Gippsland fails children

“DISTURBING” figures tabled in state parliament this week showed the state’s “flawed” child protection system is failing Gippsland more than any other region.

The Protecting Victoria’s Vulnerable Children Inquiry has identified Gippsland as having the highest proportion of young people admitted to out-of-home (state) care, in its final report tabled on Tuesday, prompting immediate calls for urgent action.

Berry Street regional director Trish McCluskey welcomed the report’s 90 recommendations for change, but told The Express Gippsland’s figures were “nothing short of disturbing”.

Ms McCluskey called for the State Government to ensure some of its earliest responses, announced this week, were focused on Gippsland.

She said statistics proving Gippsland had more than three times the rate of children in out-of-home care, compared with eastern and southern metropolitan regions’ rates were “utterly terrible”.

Though Gippsland had just four to five per cent of the state’s population, it was tackling around 15 per cent of Victoria’s child protection workload, Ms McCluskey said.

“It is utterly terrible what this says about the needs of children in Gippsland and it also helps to explain why our child protection services in Gippsland are under so much pressure.”

The report showed that in 2009-10 Gippsland had 66 reports to its child protection service per 1000 children – the highest ratio in the state, while about 10 children and young people aged between 0-17 years per 1000 in the region were admitted to out-of-home care.

At the end of June 2010, the proportion of ‘child and young people’ in out-of-home care per 1000 ranged from 2.7 in the eastern metropolitan region compared with 10 in Gippsland, the report said.
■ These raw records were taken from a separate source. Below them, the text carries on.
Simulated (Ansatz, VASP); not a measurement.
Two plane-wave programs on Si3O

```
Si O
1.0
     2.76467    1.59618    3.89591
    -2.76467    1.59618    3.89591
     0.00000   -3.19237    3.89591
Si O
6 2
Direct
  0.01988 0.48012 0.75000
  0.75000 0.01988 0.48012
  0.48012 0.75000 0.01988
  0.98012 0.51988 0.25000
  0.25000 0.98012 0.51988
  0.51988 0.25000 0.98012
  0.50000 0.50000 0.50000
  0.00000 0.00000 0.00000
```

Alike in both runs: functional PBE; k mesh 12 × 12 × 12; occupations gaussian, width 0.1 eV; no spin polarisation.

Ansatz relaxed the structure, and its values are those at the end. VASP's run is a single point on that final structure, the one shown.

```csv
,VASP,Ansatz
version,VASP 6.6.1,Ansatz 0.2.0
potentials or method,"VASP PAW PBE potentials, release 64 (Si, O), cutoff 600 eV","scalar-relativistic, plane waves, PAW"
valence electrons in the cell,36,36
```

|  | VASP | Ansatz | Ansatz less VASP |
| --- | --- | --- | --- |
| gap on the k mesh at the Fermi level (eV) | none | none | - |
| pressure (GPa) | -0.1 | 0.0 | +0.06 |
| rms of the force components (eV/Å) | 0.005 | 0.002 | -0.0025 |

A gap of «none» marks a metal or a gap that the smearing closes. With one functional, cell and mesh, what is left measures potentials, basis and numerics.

One of the report’s recommendations was for child protection workforce numbers to reflect a region’s established need rather than its population and Ms McCluskey welcomed moves to overhaul the “equity formulas” currently in use.

On Tuesday the State Government announced an initial $61.4 million over four years to “start improvements to service delivery at the frontline”.

Aside from recruiting additional child protection workers, the government committed to expanding Child FIRST and family support services in “areas of extreme need”.

The funding aims to establish, state-wide, three new multi-disciplinary centres “where police, child protection officers and specialist counsellors are located together” to address child sexual abuse in and out of the home.

Yesterday Ms McCluskey said if one of the centres was not located in Gippsland she would be “very surprised and would want to know why”.

In its own submission to the inquiry, and as part of another joint submission with other community service organisations, Berry Street called for increased investment in early years programs and a “big plan” for out-of-home care, including increasing payments to Victoria’s foster carers – “a dwindling group” who were among the worst paid in Australia.

“We want that significantly reviewed,” Ms McCluskey said.

The retention of child protection workers was a challenge demanding much more than increased recruitment, Ms McCluskey said.

“Each time there is a report like this, the immediate response is to put more workers on but until we can retain those workers, and have strategies to manage (them), we can keep recruiting until we are blue in the face but is is a revolving door,” she said.

“The nature of their job is really difficult and how much they are paid is a major issue. Until those issues are addressed it is hard to imagine anything is going to change. There needs to be a recognition of the incredible pressure our staff here have been under.”

Ms McCluskey said Gippsland’s demographic features, including entrenched poverty, high levels of family violence and intra-familial sexual abuse, were behind the statistics reported this week.

Solutions, “that don’t have us on the front pages for all the wrong reasons”, would come from collaborations between community service organisations, government departments and political parties.

State Member for Morwell Russell Northe supported Ms McCluskey’s comments.

“This is not a table you want to be at the top of but the facts are there, that from Gippsland’s perspective the numbers are extremely high so for any positive outcomes of investment to occur around prevention and support, I am certainly advocating..to see this happen in Gippsland,” Mr Northe said.

He said State Community Services Minister Mary Wooldridge was “well aware of the need” in Gippsland.

He said the report’s figures indicated Gippsland should be a future venue of a multi- disciplinary centre and he recognised “many good (child protection) workers” had left their jobs for “a range of reasons and certainly pay is a part of that”.

Mr Northe said a local working group, including representatives from the Gippsland Centre Against Sexual Assault, Victoria Police, relevant departmental agencies and local social and community workers, had been advocating for a local multi- disciplinary centre.

Mr Northe agreed future preventative strategies were crucial.

“This is a horrendous thing and we need to get in earlier,” he said

To view the full report visit http://www.childprotectioninquiry.vic.gov.au/report-pvvc-inquiry.html.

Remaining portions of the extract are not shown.